Defining Oracle’s AI Infrastructure Bet
Oracle’s AI infrastructure bet is a long-term plan to spend tens of billions of dollars on Oracle Cloud Infrastructure capacity so it can deliver large contracted AI and cloud workloads while still turning that investment into sustainable profits. That definition captures why the coming Q4 FY2026 earnings update matters so much. Oracle has tied its applications and database future to Oracle Cloud Infrastructure (OCI), whose ability to run large-scale AI workloads now shapes how investors, ERP leaders, and architects view the company. The backlog of remaining performance obligations reached USD 553 billion (approx. RM2.55 trillion) by the end of Q3 FY2026, setting the stage for a debate: is this a revenue bridge that will justify huge capex, or a capital burden that could strain the balance sheet before returns appear?
Backlog vs. Oracle OCI Capex Spending
Oracle expects FY2026 revenue of USD 67 billion (approx. RM308.2 billion) and capital expenditures of USD 50 billion (approx. RM230 billion), a ratio that highlights the capital intensity behind its AI push. At the same time, the company has lifted FY2027 revenue guidance to USD 90 billion (approx. RM413.8 billion), implying a much larger cloud and AI revenue base as backlog turns into usage. The core tension is clear: Oracle OCI capex spending must convert a USD 553 billion (approx. RM2.55 trillion) backlog into durable, profitable AI infrastructure revenue rather than thin-margin capacity. According to Mizuho’s Siti Panigrahi, Oracle may need at least USD 80 billion (approx. RM368.3 billion) of additional spending over three years before free cash flow turns positive in 2029 and grows to USD 36 billion (approx. RM165.5 billion) in 2030, a timeline that tests investor patience.
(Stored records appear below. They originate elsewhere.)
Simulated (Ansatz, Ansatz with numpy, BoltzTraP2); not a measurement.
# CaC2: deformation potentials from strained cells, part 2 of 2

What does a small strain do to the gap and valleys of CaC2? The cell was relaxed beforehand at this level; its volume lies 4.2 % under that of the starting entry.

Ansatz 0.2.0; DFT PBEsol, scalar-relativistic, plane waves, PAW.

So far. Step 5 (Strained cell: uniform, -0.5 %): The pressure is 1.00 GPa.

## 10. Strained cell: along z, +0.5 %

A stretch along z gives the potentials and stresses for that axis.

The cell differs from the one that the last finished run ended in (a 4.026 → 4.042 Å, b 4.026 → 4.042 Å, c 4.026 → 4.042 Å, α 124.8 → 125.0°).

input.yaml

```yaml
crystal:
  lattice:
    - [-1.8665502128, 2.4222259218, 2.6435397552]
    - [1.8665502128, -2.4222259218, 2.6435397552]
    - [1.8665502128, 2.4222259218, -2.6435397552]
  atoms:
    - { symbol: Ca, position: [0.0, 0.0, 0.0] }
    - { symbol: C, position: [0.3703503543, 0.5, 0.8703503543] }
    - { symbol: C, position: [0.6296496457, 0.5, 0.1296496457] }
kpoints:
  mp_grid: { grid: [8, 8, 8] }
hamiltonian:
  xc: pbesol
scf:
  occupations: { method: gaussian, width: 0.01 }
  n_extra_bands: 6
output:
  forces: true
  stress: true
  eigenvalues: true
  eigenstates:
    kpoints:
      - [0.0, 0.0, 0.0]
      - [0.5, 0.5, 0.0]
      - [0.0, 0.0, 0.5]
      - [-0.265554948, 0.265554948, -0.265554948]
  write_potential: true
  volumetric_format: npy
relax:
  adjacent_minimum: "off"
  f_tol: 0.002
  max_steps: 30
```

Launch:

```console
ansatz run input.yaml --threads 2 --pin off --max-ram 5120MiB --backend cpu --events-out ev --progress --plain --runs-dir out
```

Can AI Infrastructure Profitability Keep Up With Debt?
The economics of AI infrastructure profitability will dominate the Q4 FY2026 call. Oracle must show that the borrowing needed for server capacity stays under USD 100 billion (approx. RM460.9 billion) while still funding enough GPUs, data centers, and networking to serve its backlog. Management has to connect several dots: backlog conversion, AI-driven revenue growth, debt capacity, and the path to stronger free cash flow. If OCI can scale efficiently, the backlog looks like a buffer that smooths growth and supports cloud capex returns. If not, the same commitments start to resemble a long-term liability. Options data reported by Bloomberg and others suggests traders expect about a 12% move in the stock around earnings, underlining how sharply the market will react to any sign that Oracle’s AI infrastructure model cannot earn its cost of capital.
Intel and the Enterprise AI Server Wave
Oracle is not alone in riding AI infrastructure demand. Enterprise AI servers are also lifting chipmakers, with Intel benefiting from new agentic AI server designs that still rely heavily on CPUs. Bank of America has reportedly raised its Intel price target to USD 135 (approx. RM622.2), signaling confidence that CPU demand will grow alongside accelerators as customers deploy more sophisticated AI workloads. While Intel’s story differs from Oracle’s, both reflect the same question: can the AI infrastructure spending cycle deliver returns at scale, or will it compress margins across the value chain? For enterprises, these moves suggest that capacity for AI workloads will be available, but the long-term cost of that capacity – shaped by vendors’ need to recoup large investments – may influence cloud pricing, contract terms, and hardware refresh cycles.

What Q4 FY2026 Means for Cloud Capex Returns
For Oracle customers and partners, the earnings call is about more than quarterly numbers. It will reveal whether Oracle can balance AI growth, free cash flow pressure, and debt while still investing in core ERP and database products. If Oracle confirms expectations for about 34% revenue growth in FY2027, the company can argue that cloud capex returns will scale as AI workloads ramp on OCI. Weak guidance, or vague financing plans, would instead raise doubts about whether today’s Oracle OCI capex spending is crowding out other priorities. For system integrators and transformation leaders, this shifts attention to cloud capacity planning, resilience, and vendor balance-sheet health as part of ERP strategy. The market is starting to test not only who can build the largest AI infrastructure, but who can make it pay.